There are two main settings that have been studied: the whitebox case in which one has the arithmetic circuit and can inspect it, and the blackbox case in which one knows some things about the circuit (size, formal degree, ...) but cannot inspect it, only evaluate it on some values.
Here are some of the restrictions on the circuits that have been studied:
- Bounded depth: The depth of a circuit is the longest path from an input to the output gate. Testing circuits of depth $2$ is trivial, depth $3$ is very well understood (completely solved? I do not know...), depth $4$ is also well understood. There are results showing that solving the problem for depth-$3$ and depth-$4$ circuit is almost the same as solving the general case.
- Top/bottom fan-in: For bounded-depth circuits, many results have been proved when the fan-in (or arity, that is the number of inputs to a given gate) of either the top gate or the bottom gates is bounded.
- Other restrictions such as a bound on the number of times a variable is used have also been studied.

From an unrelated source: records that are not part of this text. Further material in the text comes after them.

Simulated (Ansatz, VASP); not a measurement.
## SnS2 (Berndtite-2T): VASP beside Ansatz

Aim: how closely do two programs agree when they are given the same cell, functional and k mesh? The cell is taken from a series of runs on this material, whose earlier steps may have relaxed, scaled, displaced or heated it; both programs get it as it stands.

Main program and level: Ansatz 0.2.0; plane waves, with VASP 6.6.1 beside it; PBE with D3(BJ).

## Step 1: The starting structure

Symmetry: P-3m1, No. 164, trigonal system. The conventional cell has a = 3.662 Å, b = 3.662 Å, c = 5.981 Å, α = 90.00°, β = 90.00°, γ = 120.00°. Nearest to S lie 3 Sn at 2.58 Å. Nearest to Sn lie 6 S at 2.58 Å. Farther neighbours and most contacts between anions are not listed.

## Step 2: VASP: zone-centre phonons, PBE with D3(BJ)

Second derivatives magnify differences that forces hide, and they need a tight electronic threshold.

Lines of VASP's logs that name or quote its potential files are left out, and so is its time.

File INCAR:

This survey by Nitin Saxena is a good source for these results. Note though that it is already more than one year (!) old, and this is a very active area. So the most recent results are not covered.
Finally, there are links between the derandomization of PIT and the derandomization of other problems:
- Noether's Normalization Lemma, by Ketan D. Mulmuley;
- Multivariate Polynomial Factorization, by Swastik Kopparty, Shubhangi Saraf and Amir Shpilka.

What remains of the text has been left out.